From the unreliability of advertising numbers and the unregulated automation of advertising bidding wars, to the simple fact that online ads mostly fail to work, Hwang demonstrates that while consumers’ attention has never been more prized, the true value of that attention itself—much like subprime mortgages—is wildly misrepresented. And if online advertising goes belly-up, the internet—and its free services—will suddenly be accessible only to those who can afford it.
Deeply researched, convincing, and alarming, Subprime Attention Crisis will change the way you look at the internet, and its precarious future.
FSG Originals × Logic dissects the way technology functions in everyday lives. The titans of Silicon Valley, for all their utopian imaginings, never really had our best interests at heart: recent threats to democracy, truth, privacy, and safety, as a result of tech’s reckless pursuit of progress, have shown as much. We present an alternate story, one that delights in capturing technology in all its contradictions and innovation, across borders and socioeconomic divisions, from history through the future, beyond platitudes and PR hype, and past doom and gloom. Our collaboration features four brief but provocative forays into the tech industry’s many worlds, and aspires to incite fresh conversations about technology focused on nuanced and accessible explorations of the emerging tools that reorganize and redefine life today.

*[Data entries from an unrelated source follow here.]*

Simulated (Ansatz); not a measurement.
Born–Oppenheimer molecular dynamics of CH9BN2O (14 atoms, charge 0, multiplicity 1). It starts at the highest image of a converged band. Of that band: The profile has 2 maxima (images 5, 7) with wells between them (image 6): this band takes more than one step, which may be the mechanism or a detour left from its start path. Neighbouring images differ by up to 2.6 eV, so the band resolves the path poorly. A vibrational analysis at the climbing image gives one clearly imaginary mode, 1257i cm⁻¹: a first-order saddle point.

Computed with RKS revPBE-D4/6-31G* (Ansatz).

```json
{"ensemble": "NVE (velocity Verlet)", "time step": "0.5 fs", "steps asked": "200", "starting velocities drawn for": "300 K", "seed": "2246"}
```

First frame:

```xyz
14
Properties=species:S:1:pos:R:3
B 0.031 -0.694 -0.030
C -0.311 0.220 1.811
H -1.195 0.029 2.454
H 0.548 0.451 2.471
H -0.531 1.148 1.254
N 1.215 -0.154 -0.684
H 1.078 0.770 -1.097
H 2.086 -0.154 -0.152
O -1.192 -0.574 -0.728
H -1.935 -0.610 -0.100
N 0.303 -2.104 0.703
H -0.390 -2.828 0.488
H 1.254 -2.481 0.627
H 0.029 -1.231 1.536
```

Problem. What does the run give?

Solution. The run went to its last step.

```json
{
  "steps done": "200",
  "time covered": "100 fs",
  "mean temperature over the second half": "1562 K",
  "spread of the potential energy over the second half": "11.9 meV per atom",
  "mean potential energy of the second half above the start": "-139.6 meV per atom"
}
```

Hwang, a research fellow at Georgetown University's Center for Security and Emerging Technology, rebukes the current economic model of the internet in his bracing debut. Claiming that programmatic digital advertising ("the money machine that has fueled the meteoric rise of the most prominent tech giants and content creators of the modern era") is built on fraudulent metrics, Hwang compares the current situation to the 2008 subprime mortgage crisis and the 1929 stock market crash. Marketing agencies and companies such as Facebook and Google, which make their profits on ad sales, have "systemic incentives to oversell the value and price of advertising inventory," Hwang writes. He notes that younger (and more valuable) demographic groups are unlikely to click on ads, and describes how techniques such as "click farming" and "domain spoofing" exploit ad buyers. In addition to a familiar call for tighter industry regulation, Hwang makes the more radical argument that "a well-considered and structured implosion" of the programmatic advertising model would pave the way for a better internet that's not funded by the commodification of user attention. Using apt analogies and accessible terminology, Hwang makes a persuasive case that the internet bubble is bound to burst. This wake-up call rings loud and clear.